Python's `copy` Module

Python's `copy` Module

This article explains Python's copy module.

Focusing on the differences between shallow and deep copies, we provide a clear explanation—from the basic mechanisms of object duplication to applications in custom classes—along with practical examples.

YouTube Video

Python's copy Module

Python's copy module is the standard module for handling object duplication (copying). The goal is to understand the difference between shallow and deep copies and to be able to control copying behavior for custom objects.

Basics: What is a shallow copy?

Here we illustrate the behavior of shallow copies for mutable objects such as lists and dictionaries. A shallow copy duplicates only the top-level object and shares the references inside.

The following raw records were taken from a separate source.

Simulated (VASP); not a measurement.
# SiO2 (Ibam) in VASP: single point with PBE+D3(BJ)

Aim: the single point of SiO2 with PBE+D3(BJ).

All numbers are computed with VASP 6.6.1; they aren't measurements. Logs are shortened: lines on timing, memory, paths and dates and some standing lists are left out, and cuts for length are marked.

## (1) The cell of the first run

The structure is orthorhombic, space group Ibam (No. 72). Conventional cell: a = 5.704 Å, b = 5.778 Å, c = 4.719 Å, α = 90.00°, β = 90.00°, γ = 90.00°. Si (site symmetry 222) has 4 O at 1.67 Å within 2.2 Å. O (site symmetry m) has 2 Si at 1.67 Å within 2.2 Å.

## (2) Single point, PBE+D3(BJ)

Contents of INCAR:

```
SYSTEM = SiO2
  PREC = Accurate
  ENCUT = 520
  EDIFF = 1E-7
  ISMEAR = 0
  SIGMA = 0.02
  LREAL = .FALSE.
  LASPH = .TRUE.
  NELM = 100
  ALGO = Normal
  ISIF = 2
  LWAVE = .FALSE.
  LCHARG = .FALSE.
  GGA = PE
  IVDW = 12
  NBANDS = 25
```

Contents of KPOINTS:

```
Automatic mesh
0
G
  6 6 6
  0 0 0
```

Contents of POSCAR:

 1# Example: shallow copy with lists and dicts
 2import copy
 3
 4# A nested list
 5original = [1, [2, 3], 4]
 6shallow = copy.copy(original)
 7
 8# Mutate nested element
 9shallow[1].append(99)
10
11print("original:", original)  # nested change visible in original
12print("shallow: ", shallow)

In this code, the top-level list is duplicated, but the inner sublists are shared by reference, so shallow[1].append(99) is also reflected in original. This is a typical behavior of a shallow copy.

What is a deep copy?

A deep copy recursively duplicates the object and all of its internal referents, producing an independent object. Use it when you want to safely duplicate complex nested structures.

 1# Example: deep copy with nested structures
 2import copy
 3
 4original = [1, [2, 3], {'a': [4, 5]}]
 5deep = copy.deepcopy(original)
 6
 7# Mutate nested element of the deep copy
 8deep[1].append(100)
 9deep[2]['a'].append(200)
10
11print("original:", original)  # original remains unchanged
12print("deep:    ", deep)

In this example, changes to deep do not affect original. deepcopy copies the entire object graph, yielding an independent replica.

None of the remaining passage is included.